I know this is a rather trivial isomorphism, but I am going to give a proof a shot.Is this completely correct?
Define a linear map $T:\textbf{F}^{\{1,2\}} \rightarrow \textbf{F}^2$ by $T(f)=(f(1),f(2))$
to prove injectivity:
Suppose $T(f)=(0,0) \implies f=0$ where $f$ is the zero function in $\textbf{F}^{\{1,2\}}$
So null$T=\{0\}$ and $T$ is injective.
to prove surjectivity:
Suppose $(x,y) \in \textbf{F}^2$
Let $f:\{1,2\} \rightarrow \textbf{F}$ such that $f(1)=x,f(2)=y$
Thus every $(x,y) \in \textbf{F}^2$ is in the range of $T$, proving surjectivity.

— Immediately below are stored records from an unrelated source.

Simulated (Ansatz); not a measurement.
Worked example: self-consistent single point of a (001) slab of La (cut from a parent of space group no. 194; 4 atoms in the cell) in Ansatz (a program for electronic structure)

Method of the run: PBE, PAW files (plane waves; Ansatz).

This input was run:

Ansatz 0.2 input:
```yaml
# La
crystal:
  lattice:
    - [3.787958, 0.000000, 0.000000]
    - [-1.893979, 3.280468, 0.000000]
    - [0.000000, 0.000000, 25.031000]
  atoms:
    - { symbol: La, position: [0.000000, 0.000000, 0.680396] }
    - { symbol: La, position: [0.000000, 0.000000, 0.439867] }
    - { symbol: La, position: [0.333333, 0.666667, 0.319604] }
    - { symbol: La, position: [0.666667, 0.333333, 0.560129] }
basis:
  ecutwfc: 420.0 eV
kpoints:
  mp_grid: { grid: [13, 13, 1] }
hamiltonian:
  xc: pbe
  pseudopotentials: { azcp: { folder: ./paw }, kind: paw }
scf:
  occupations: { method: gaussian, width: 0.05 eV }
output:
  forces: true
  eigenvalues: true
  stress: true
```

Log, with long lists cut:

TO finish off the proof prove $T$ is linear.
Let $f,g \in \textbf{F}^{\{1,2\}},c,d \in \textbf{F} $
$T(cf+dg)=((cf+dg)(1),(cf+dg)(2))=(cf(1),cf(2))+(dg(1),dg(2))=c(f(1),f(2))+d(g(1),g(2))$
$=cT(f)+dT(g)$
Your proof looks fine to me! Well done!